I've played with a 4-direction hurt (I call it a death animation) before. There were some problems.

The biggest was that there just wasn't room to get knocked off your feet on the side views, if you're standing in the middle of a 64x64 square. You'd have to somehow fall in the middle of where you were just standing. Either you go to a crouch first, then go Splat!, or we'll have to require the user to move the figure left or right as they're falling a certain distance. 

There is a precident for the latter-- the fighter game genre has plenty of these kinds of frames, and people figure it out. And it would read better using this method than a careful crouch-prone combo. It'd need to be carefully documented, though.

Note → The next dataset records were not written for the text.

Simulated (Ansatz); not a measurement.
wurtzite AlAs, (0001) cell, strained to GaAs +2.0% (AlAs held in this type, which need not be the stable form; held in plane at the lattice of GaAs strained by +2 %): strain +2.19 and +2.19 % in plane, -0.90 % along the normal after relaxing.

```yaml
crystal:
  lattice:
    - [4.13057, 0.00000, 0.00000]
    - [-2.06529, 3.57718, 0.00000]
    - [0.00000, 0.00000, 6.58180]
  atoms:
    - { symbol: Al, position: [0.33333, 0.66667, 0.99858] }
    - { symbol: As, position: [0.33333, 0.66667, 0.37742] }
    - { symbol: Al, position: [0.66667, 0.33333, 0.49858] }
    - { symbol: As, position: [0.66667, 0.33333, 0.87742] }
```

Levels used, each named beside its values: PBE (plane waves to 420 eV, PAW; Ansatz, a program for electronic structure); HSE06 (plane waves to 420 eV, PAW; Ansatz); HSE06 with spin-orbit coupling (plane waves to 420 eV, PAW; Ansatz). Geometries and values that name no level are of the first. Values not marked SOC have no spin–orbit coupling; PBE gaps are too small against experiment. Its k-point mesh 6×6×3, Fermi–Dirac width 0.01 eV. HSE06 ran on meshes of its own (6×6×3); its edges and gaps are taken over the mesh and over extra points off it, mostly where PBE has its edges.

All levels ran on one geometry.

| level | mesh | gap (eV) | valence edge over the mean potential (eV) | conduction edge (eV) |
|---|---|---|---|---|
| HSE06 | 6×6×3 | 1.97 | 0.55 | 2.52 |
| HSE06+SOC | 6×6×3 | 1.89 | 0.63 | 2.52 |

I'm not sure how you're going to set NPC character assets from PC assets, though. And I wonder if requiring all animations for all assets are really the way to go here.

Friday, April 8, 2022 - 17:44

That looks amazing, Bzt! ... Honestly, I wish I had that compiled when I first started working with LPC. The original style guide wasn't nearly as thorough.

As soon as the animation standards are in, I'll be happy to link it in my LPC repository.

Wednesday, April 6, 2022 - 19:46

Thank you, everyone!

And keep up the great work! All the submissions were great, and I'm thrilled to see them. :)

Thursday, March 3, 2022 - 08:28

I also have an LPC repository with a unified palette here: https://github.com/ElizaWy/LPC

It is a "branch LPC" project, particularly where the characters are concerned.

Saturday, February 26, 2022 - 20:46

One thing I will say-- when making a palette, have some common objects sketched out, as well as some basic shapes like a cube, a cylinder, things like that. Grass is also pretty vital.

The colors of your palette will set the standard for how you handle shading. It's really important, and I wish I'd realized how much it affected... pretty much everything before I started. LPC uses 6 color ramps; that's pretty darn big. But a lot of modern pixel art will have 10+ color ramps, with very subtle texture shades for things like water and grass. So figure out your art style and plan accordingly.

Thursday, December 9, 2021 - 23:03

If you'd like to preview my palette ramps while you figure the Python tool out, I made some easy-to-follow guides for skin / clothing: https://imgur.com/a/7XOZSwO

Hope that helps! Note that they won't work on everything, because different creators use different shading techniques.

Thursday, June 24, 2021 - 13:43

Yes, of course. :) Have fun!

Wednesday, June 23, 2021 - 16:36

I've made several armor sets, and the main constraint is the pixel size. You'll need to pick out the most distinctive feature of the armor and lean into that to make it recognizeable. Adding a knee-high skirt to slightly modified chain armor, a particular style of shoulder pads, and a traditional Chinese helm might do the trick. It really depends on what you're going for, how good is good enough-- and how many animations you want to support.

Helms would be the easiest, because once you've done the front, side, and back (and a few custom additions for the death animation) you're pretty much done and just need to place it correctly.

These are my LPC armor designs. I've also got a range of helmets on my gallery.

Wednesday, April 28, 2021 - 11:09

Those really do look incredible. Well done!

Wednesday, April 28, 2021 - 11:06

Honestly...? I did not like the original LPC grass-green. I felt like it washed out everything around it and clashed with the characters.

The greens were a combination of painting, adjusting, painting some more, finding games that resembled LPC's general 'look' and color picking / comparing with those, followed by more adjustments, followed by staring hard at Dawnbringer's palette analyzer tool. I also tried reducing the colors of the most basic LPC tilesets, and... there's just too many. It doesn't work.

The other problem was that the set would need to be pretty versitile, since LPC is a bit generic, and you never know what's going to be asked of it. Link to the Past, for instance, also has a bright RPG-ish palette... and half of its 120 Light World tiles are green. I can't afford that, not with a 5-6 shade ramp everywhere. Four green ramps was about what I was able to manage without compromising the rest.

I have more terrain tiles, as well-- updated animated lava, volcanic rock with a red glow between the cracks, an entirely new sand set, and new animated water for said sand (which has gone from yellow to a rich peach and honestly looks ten times better), and a new cliff face inspired by LttP's cliff tiles.